Under the careful watch of director Christina Mitropoulou ’04, the four characters in “Closer” are soon revealed to be “sad strangers photographed beautifully,” to borrow a line from this poignant and timely play. Timely, only because Valentine’s Day, of all days, is perfectly suited to contemplation of all things related to love and sex — and such contemplation is thrust upon you most gracefully by Dan, Alice, Anna and Larry as they move in and out of each other’s lives with varying degrees of tact, cruelty, passion and regret.
After rescuing her from the roadside after she was hit by a truck, Dan (Patricio Zambrano-Barragan ’05), the obituary writer, and Alice (Elissa Yudofsky ’03), the stripper, move in together. He captures her bizarre and mysterious life in a novel, and though she is “completely lovable and completely unleaveable,” his love for Alice drops away when he meets Anna, the photographer hired for his book jacket portraits (Ilia Medina ’05). After fruitlessly professing his love for her, Dan decides to have a bit of fun. He tricks the smarmy Larry (Jacob Brogan ’05), by way of a raunchy cybersex session (one of the play’s funniest and most ingeniously staged moments) into a meeting with “Blow Joy,” his online identity. After arriving at the London Zoo aquarium, in his white labcoat (“bring the white coat, no f*** without it”), Larry mistakes Anna for Blow Joy, and the trick is revealed. But no harm is done, as the play now has it’s second pair of lovebirds.
Once these pairings are established, they are free to be broken, and broken they are, in all possible ways and with as catastrophic results as one can imagine. Danny and Anna begin a year long affair, which breaks up both couples, sends Alice back into working at a strip club and turns Larry’s caustic wit into an equally caustic masochism.
The resolution of these upheavals is not pretty, but is strikingly authentic, and provides a comforting reminder that nothing is ever really severed, but simply fades. The tragedy of this play is softened by its dogged conviction that there is still something quite lovely in that which can drive these lovers to such hateful heights of cruelty to one other.
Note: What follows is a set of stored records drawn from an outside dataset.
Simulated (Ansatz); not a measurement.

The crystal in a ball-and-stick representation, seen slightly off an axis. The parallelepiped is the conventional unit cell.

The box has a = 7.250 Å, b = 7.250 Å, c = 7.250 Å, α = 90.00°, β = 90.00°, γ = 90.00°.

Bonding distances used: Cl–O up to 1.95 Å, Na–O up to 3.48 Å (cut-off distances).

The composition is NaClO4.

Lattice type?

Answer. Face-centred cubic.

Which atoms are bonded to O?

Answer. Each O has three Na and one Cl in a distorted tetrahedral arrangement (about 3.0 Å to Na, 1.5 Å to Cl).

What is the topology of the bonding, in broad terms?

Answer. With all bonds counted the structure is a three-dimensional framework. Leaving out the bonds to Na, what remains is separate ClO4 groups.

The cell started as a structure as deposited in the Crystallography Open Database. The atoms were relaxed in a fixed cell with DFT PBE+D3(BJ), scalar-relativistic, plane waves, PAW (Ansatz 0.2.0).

There are problems, of course, but these are very minor and pardonable, given the strength of the play and the overall strength of the acting. Zambrano-Barragan tends to trail off at the end of his lines, making his acting somewhat less credible. His Alice, Yudofsky, isn’t entirely convincing in the extreme sexuality required by her character, a naivete perhaps appropriate to her damaged coquette but certainly incongruous with her usual costume of some very sexy, very scanty lingerie and some expectation that a career stripper would have developed a greater sense of her own irresistibility. Another curious aspect of Alice’s character is her seeming obsession with peeling oranges, which, if somehow a key to her character, is a strange and distracting one.
The most satisfying parts of “Closer” are the scenes between Brogan and Medina, who are superb individually and even better together. They are positively crackling when they flirt, fight and even so much as glance at each other sideways. At one point, Brogan becomes a Hannibal Lecter-esque maniac, letting his usual control over self and character slip, but his severity usually remains believable and wonderfully difficult to watch. His acidic words and manner work beautifully with Medina’s clear-sighted confidence and dripping sexuality, so that when they admit their respective infidelities, and she screams, “He tastes like you but sweeter!” his bitter “That’s the spirit!” has you holding your breath, amazed.
In “Closer,” each of these pairings provide further insight into the beautiful cruelty of love.